Author(s): Wilshire, H. Gaylord
Date of publication: 12 October 1901
Volume number: none
Issue number: 40
Pagination: 5

 
Citation
Wilshire, H. Gaylord. “Free Ads for Willie Hearst.” Challenge 12 Oct. 1901 n40: p. 5.
 
Transcription
full text
 
Keywords
William Randolph Hearst; Hearst newspapers; H. Gaylord Wilshire.
 
Named persons
Marcus Hanna; William Randolph Hearst; Abraham Lincoln; William McKinley; George Washington.
 
Notes
Authorship of the editorial (below) is not credited in the magazine, but the editorial’s content implies the author is H. Gaylord Wilshire.
 
Document

 

Free Ads for Willie Hearst

     I don’t like to jump on a man when he is down, particularly when I think he is only half-way down and rapidly rising again. I refer to my friend, Mr. Hearst, who is just now getting all sorts of advertising from his business rivals because he used unparliamentary language regarding the late President McKinley previous to the assassination. Hearst is now making himself a laughing-stock, outdoing all in the most extravagant laudations of the late President McKinley, putting him on a pedestal with Lincoln and Washington; whereas it was not many weeks ago that he spoke of him as—

                                   “bar one, the most despised and hated creature in the hemisphere—his name hooted, his figure burned in effigy.”

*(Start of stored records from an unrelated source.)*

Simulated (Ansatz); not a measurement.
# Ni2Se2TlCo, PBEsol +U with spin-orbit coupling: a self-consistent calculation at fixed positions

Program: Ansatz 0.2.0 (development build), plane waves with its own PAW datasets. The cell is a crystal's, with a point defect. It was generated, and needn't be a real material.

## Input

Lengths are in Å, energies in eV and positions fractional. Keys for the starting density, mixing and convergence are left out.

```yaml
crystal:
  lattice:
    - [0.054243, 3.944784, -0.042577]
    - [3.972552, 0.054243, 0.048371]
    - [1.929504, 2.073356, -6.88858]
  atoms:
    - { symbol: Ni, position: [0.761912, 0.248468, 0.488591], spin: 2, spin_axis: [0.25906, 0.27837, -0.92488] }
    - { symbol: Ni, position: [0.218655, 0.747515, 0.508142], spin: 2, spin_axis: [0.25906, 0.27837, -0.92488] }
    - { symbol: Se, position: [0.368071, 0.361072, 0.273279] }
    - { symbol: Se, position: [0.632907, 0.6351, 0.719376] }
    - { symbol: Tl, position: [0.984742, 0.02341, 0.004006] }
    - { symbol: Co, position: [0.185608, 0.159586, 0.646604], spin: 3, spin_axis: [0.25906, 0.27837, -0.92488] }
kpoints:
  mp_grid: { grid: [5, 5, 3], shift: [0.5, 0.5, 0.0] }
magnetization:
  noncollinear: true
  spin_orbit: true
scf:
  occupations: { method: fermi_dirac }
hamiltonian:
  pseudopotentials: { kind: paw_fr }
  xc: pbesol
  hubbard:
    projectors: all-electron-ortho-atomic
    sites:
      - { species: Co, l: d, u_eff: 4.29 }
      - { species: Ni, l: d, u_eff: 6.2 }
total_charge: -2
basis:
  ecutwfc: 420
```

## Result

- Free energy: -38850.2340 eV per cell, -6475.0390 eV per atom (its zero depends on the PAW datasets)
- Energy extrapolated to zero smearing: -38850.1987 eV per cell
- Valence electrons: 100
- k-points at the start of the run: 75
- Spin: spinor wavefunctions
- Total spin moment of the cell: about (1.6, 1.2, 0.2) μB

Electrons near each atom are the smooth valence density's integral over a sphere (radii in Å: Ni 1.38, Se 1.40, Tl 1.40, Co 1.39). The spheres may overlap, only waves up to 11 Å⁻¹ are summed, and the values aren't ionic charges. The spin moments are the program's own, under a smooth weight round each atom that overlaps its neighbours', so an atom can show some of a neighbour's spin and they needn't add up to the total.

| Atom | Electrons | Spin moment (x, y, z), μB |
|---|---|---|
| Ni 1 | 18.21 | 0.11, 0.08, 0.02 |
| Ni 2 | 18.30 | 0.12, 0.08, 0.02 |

     The trouble with Hearst is that he has no clear conception of either politics or business, and is running his paper upon the plan of giving the people the views he thinks they want, irrespective of whether those views are right or wrong; and, moreover, with no accurate knowledge of what is really wanted. He is like a grocer meeting the demand of his customers for cheap sugar by giving them sanded sugar and then excusing himself by saying he thought they wanted sanded sugar.
     Hearst has neither morals nor science to guide him in running his papers, and that he is making a financial success is only to be explained on the hypothesis that his competitors are not only lacking in what he lacks, but they lack his money and dash as well.
     It’s really a great pity that Hearst does not follow CHALLENGE more religiously. It would be a good thing for both his readers and his exchequer. If I could not add $100,000 a year to his profits by having the direction of his editorial policy, I would consider my brain failing.
     People no longer are silly enough to wish individuals made responsible for the faults of a political and industrial system confessedly beyond the control of any individual.
     It’s well enough to make fun of the Hannas and the Morgans, and direct attention to their confessed inability to control the financial forces under their nominal control, but to vituperate them simply clouds the issue. We do not wish to know whether Hanna is a brute or an angel, but we do wish the public to realize that whether he is one or the other that the brutality of the industrial system forces him to brutal methods. Hearst knows this well enough himself. There is no business man that is not forced to know it. Now, knowing that it is the system and not the Hanna, why does he not base his editorials on the facts of the case as they are, and not as he thinks the public fancy them. The trouble with Hearst and his editors is that they have never mixed with the people and they underrate the intelligence of the masses. Mr. Hearst should accompany me on one of my lecturing trips if he would get next. I need a good newspaper man on my entourage when I travel, anyway.